Seen On The Streets of Seattle: Notes on Graffiti Knitting

Knitta is a Houston-based group of knitting graffiti artists. I saw this piece at the Frye Art Museum in Seattle after seeing an interesting exhibit of Henry Darger's Vivian Girls drawings, and had a few thoughts on it.


The pieces seem to be generally made for standard-sized objects like this guardrail - they also make sleeves for car antennas, scarves for light poles, and hats for fire hydrants. The pieces are knitted in advance and zip-tied to their host objects.


On the simplest level, the artists are playing with the tension between the domestic connotations of knitting and the public perception of graffiti as an antisocial and radical act, and this may be the group's main purpose. The Stranger (a Seattle weekly, which I used to freelance for when I lived in Seattle) wrote a straightforward piece about Knitta's visit and basically took this position.

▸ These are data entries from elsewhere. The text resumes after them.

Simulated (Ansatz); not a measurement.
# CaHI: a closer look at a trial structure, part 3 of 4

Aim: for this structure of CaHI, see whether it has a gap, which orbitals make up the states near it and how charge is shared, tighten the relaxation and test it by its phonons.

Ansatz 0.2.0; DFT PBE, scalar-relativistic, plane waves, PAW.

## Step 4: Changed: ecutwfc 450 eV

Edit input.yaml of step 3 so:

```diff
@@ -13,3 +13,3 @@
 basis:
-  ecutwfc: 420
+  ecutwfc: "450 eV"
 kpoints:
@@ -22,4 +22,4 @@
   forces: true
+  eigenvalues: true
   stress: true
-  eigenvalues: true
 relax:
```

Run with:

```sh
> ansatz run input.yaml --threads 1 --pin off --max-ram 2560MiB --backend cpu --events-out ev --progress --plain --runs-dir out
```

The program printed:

Personally, I think this work is a direct descendent of the '90s soft-punk movements (Riotgrrl, emo) and the subsequent '00s punk-craft movement, and in this sense is actually quite unsubversive - especially against the backdrop of a city like Seattle, which, along with Olympia, Portland, and the rest of the Northwest, gave birth to most of the above. For the casual viewer, it does not seem obvious that this should be compared to graffiti, and thus really challenges no one's assumptions. Ironically, their ingratiating and playful form exclude them from the class of objects they hope to parody, comment on, or contribute to, as far as the "audience" of non-graffiti-thinking folks is concerned, which is why I think the Stranger's view misses the point here.

The works are a little more subversive seen from the perspective of graffiti writers and their fans. Knitta's practices violate one guideline of the medium and highlights another in an interesting light.

In terms of contrasts, almost all graffiti is created on-site, and in that sense is both site-specific and a story of its own creation. Knitta's works, while carefully hand-crafted using methods that involve great skill (like good graffiti writing), are not created on-site and appear to be created as a stockpile of materials to be applied to found surfaces and objects. In this sense, Knitta's work is similar to the wheatpaste graffiti art movement, which uses pre-printed posters cut into the shapes of drawn creations, and which have faced challenges by some in the graffiti writing community as thus not qualifying as true graffiti writing, but as simple "tags" - marks that someone has been there and made their mark, but not in a thoughtful way. One argument has been that they do not demonstrate comparable skills, but I think it is equally important to recognize that most of them are not inspired by, that is, drawn out of, a space, but are applied to a space that meets the artwork's preestablished criteria. (Some of the best wheatpaste graffiti works are an exception to this rule, and are clearly site-specific.) In this sense, Knitta pieces suggest some of the strengths of each of these graffiti formats while being very different from each of them.

Wheatpastes also lack some of the excitement of painted graffiti writing because they are relatively quick to put up. A graffiti mural shows off the artist's willingness to take a substantial risk by hanging out somewhere and creating something complex in an illicit context. A wheatpaste takes as long to put up as a poster.

But knitted graffiti speaks to the medium in its acknowledgment of the fragility and short-lived nature of graffiti artworks. Murals are painted in depressed or inaccessible locations in hopes of lasting a while, but with the full knowledge that they might be painted over the next day. A viewer does not see this, however, and without a familiarity with this context the piece may suggest a permanence that it does not enjoy. Knitta's works, however, feel fragile and very temporary. They capture for a casual viewer something of the privilege of spotting something worth looking at, which clearly might not be there tomorrow or the next day. Anyone could come along with a pair of scissors and remove it.

The Stranger also reports that Knitta will be back in Seattle for the music fest Bumbershoot 2oo6:

Along with Knitta—who will be hitting some very big (think landmark-sized) Seattle targets on their Labor Day return—artists like Australia's Brett Alexander, London's Craig Fisher, and New Yorker Orly Cogan will confront preconceptions about the applied arts, via everything from subversive candy making to soft-sculpture weaponry. And on the evening of Saturday, September 2, the Knitta crew will host a workshop. The plan is to offer instructions for making some of their basic tags, like car antennae sleeves.
I look forward to seeing some Christo-like knitted objects, but again, I bet it won't look like graffiti to casual viewers. Knitta, prove me wrong!